In late 2007, 44 brand new SLA batteries (Deka 8G31) were cached by the USAP South Pole Traverse near the Beardmore Glacier at 84S 169E, a staging area for installing POLENET remote GPS stations. However these particular stations were not deployed due to logistical constraints, and the South Pole Traverse retrieved these batteries in early 2009. Since each battery was fully charged and tested prior to caching, this was a unique opportunity to assess the effect of long-term storage in deep cold on battery health. After retrieval, each battery was fully charged then re-tested with the same Midtronics Midtron 3200 conductance tester used in 2007.
Figure 1 shows changes in absolute voltage and relative conductance of each fully charged battery, with all charging and testing performed at room temperature. The average change in fully-charged voltage was -0.13V. The average change in conductance was -1%, with no battery showing a decrease in conductance greater than than 10% relative to the average conductance of 1055 mhos for a new battery. No discharge test was performed with any battery, however in our experience, conductance has been a reliable indicator of true battery capacity when compared to a discharge test. Therefore this result indicates that the Deka 8G31 battery suffers minimal, if any, decrease in capacity due to extreme cold exposure if stored in a fully charged state. A similar result was also obtained with a smaller number of Concorde PVX-1080T AGM batteries stored at the same location.

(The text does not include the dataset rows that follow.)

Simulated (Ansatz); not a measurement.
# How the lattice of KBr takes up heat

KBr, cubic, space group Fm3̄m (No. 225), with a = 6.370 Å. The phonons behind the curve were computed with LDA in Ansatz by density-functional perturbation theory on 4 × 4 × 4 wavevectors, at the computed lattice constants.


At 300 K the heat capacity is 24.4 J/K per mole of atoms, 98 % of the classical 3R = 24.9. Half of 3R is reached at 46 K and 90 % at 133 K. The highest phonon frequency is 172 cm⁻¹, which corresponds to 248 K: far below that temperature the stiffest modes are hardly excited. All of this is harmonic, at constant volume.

Furthermore, since reduction in battery capacity due to self-discharge is dramatically reduced at low temperatures as shown in Figure 2, storing these batteries cold is not only harmless but preferable.
Figure 1: Change in voltage and conductance of fully charged Deka 8G31 batteries after 14 months cold storage.
Figure 2: Nominal decrease in SLA battery capacity from self-discharge at various temperatures (from East Penn-Deka).